|Sponsor||Rep. Murphy, Patrick J.|
|Committee||Oversight and Government Reform|
|Date||April 29, 2010 (111th Congress, 2nd Session)|
|Staff Contact||John Gray|
H.R. 3393 is expected to be considered on the floor on Wednesday, April 28, under suspension of the rules. This legislation was introduced by Rep. Patrick Murphy (D-PA) on July 29, 2009.
H.R. 3393 institutes requirements for adjustments to transparency and compliance rules related to improper payments, which occur when a federal agency pays too much for a product or service, or pays an ineligible recipient. It lowers the improper payments reporting threshold for federal agencies in order to reveal million more dollars in improper payments; requires agencies to report on their corrective action plans to prevent future erroneous payments; and requires any agency with outlays greater than $1 million to recover any overpayments.
Susceptible Programs and Activities:
The bill requires the head of each agency shall to periodically review all programs and activities that the agency head administers and identify all programs and activities that may be susceptible to significant improper payments.
Reviews shall be performed for each program and activity that the relevant agency administers during the year after which this legislation is enacted at least once every three fiscal years thereafter.
The bill defines "significant" improper payments as any program or activity in the preceding fiscal year which may have exceeded $10 million of all payments made during that fiscal year and 2.5 percent of program outlays; or $100 million.
This measure directs the head of each agency to take into account factors that are likely to contribute to susceptibility to significant improper payments, such as:
Estimation of Improper Payments:
This bill directs each federal agency to produce a statistically valid or otherwise appropriate estimate of the improper payments made by each program and activity in that agency; and requires those estimates in the accompanying materials to the annual financial statement of the agency required by law.
Reports on Reducing Improper Payments:
This bill requires that with any program or activity of an agency with estimated improper payments, the head of the agency shall provide a report on causes of improper payments, actions planned or taken to correct those causes, and planned or actual completion date of actions taken to address those causes.
This report would also include a statement as to whether the agency has the resources to establish internal controls, human capital and information systems or other infrastructure in order to reduce improper payments.

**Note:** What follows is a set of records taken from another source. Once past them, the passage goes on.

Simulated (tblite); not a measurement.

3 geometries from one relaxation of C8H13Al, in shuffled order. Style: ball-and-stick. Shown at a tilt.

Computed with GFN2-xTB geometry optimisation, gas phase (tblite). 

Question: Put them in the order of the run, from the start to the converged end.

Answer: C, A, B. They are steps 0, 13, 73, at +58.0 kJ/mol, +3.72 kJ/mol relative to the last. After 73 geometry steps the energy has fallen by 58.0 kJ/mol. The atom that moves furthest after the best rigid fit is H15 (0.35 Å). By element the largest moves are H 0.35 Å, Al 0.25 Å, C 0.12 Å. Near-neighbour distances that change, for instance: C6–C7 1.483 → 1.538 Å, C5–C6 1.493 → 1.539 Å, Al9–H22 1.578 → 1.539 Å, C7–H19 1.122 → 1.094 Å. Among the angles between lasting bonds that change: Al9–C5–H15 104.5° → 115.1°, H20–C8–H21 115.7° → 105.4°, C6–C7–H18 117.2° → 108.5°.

Recovering Improper Payments:
H.R. 3393 requires the agency to provide a description of the steps taken to ensure that agency managers, programs, and any state and localities are held accountable for any improper payments through annual performance appraisal.
It also mandates that the agency provide a report on all actions the agency has taken to recover any improper payments, methods used by the agency to recover overpayments, amounts recovered, outstanding, and determined not to be collectible, an aging schedule of the amounts outstanding, summary of how recovered amount have been disposed of, any conditions giving rise to improper payments, and if the agency has determined that performing recovery audits for any program is not cost effective.
The measure requests that the Director of OMB submit a report with respect to the preceding fiscal year on actions agencies have taken to report information regarding improper payments and actions taken to recover those payments. The report shall be submitted to:
Each report shall include:
Guidance by OMB:
The measure directs OMB, no later than six months after the bill's enactment, to issue guidance for agencies to implement the new requirement. No later than six months after the bill's enactment, OMB is to issue guidance for agencies to implement the new requirements; no later than one after enactment, OMB would develop specific criteria regarding when an agency should initially be required to obtain input on internal controls, and for an agency that has demonstrated a stabilized, effective system of internal control.
The bill directs the head of each agency to conduct recovery audits for each program or activity that expends $1 million or more annually, if conducting such audits would be cost effective. The agency would be required to place priority to the most recent payments, and to payments made within programs deems susceptible to significant improper payments.
Any recovery audits are performed by a contractor, the agency could authorize the contractor to notify entities of overpayments. The contractor is prohibited from making final determinations relating to whether an overpayment occurred.
Any amount collected through recovery audit, no more than 25 percent shall be available to administer the program or activity to carry out the financial management improvement program. 25 percent would be used for the original purpose, and 5 percent would be used for inspector general activities. Any funds for financial management program and inspector general could only be expanded through annual appropriations act. All remaining amounts would be deposited in the Treasury.
The requirements for recovered funds would not apply to entitlement programs or tax-credit programs.
It also requires the head of each agency to conduct a financial management improvement program to address problems that contribute directly to improper payments and to seek to reduce errors and waste in other agency programs and operations.
The measure also requires no later than two years after the date of enactment, a study shall be conducted to determine the costs and benefits recovery audit activities and the effectiveness of using the services of private contractors, agency employees, cross-servicing from other agencies, and combination of the provision of services.
The bill defines a federal agency as in compliance with this legislation if it has reported an improper payment rate of less than 10 percent of each program and activity for which improper payments were estimated. In addition, compliance requirements include publishing an annual financial statement, conduct a specific program risk assessment, publishing improper payment estimates, publishing a corrective plan, and publishing improper payment reduction targets.
The measure requires that any agency not in compliance, to submit a plan to Congress describing the actions it will take to become compliant. If agency is determined to be noncompliant for two consecutive fiscal years for the same program, the agency would be required to spend additional funding on greater compliance efforts.
The bill directs agencies, if determined not to be compliant for three consecutive fiscal years for the same program, to submit reauthorization proposals to Congress, or submit proposals for statutory changes necessary to bring the program into compliance.
Compliance Enforcement Pilot Program:
The bill allows OMB to establish one or more pilot programs to test potential accountability tied to eliminating any improper payments. No later than five years after the bill's enactment, OMB would report to Congress on the finding included in the pilot program.
Improper payments result when a federal agency overpays for a certain product or service, or when a payment is made to an ineligible recipient, or when a payment is made but no good or service is provided to the government.
Improper payments can result from fraud or administrative errors not detected by poor financial management systems.
The Congressional Budget Office (CBO) has not yet provided a cost estimate for this bill.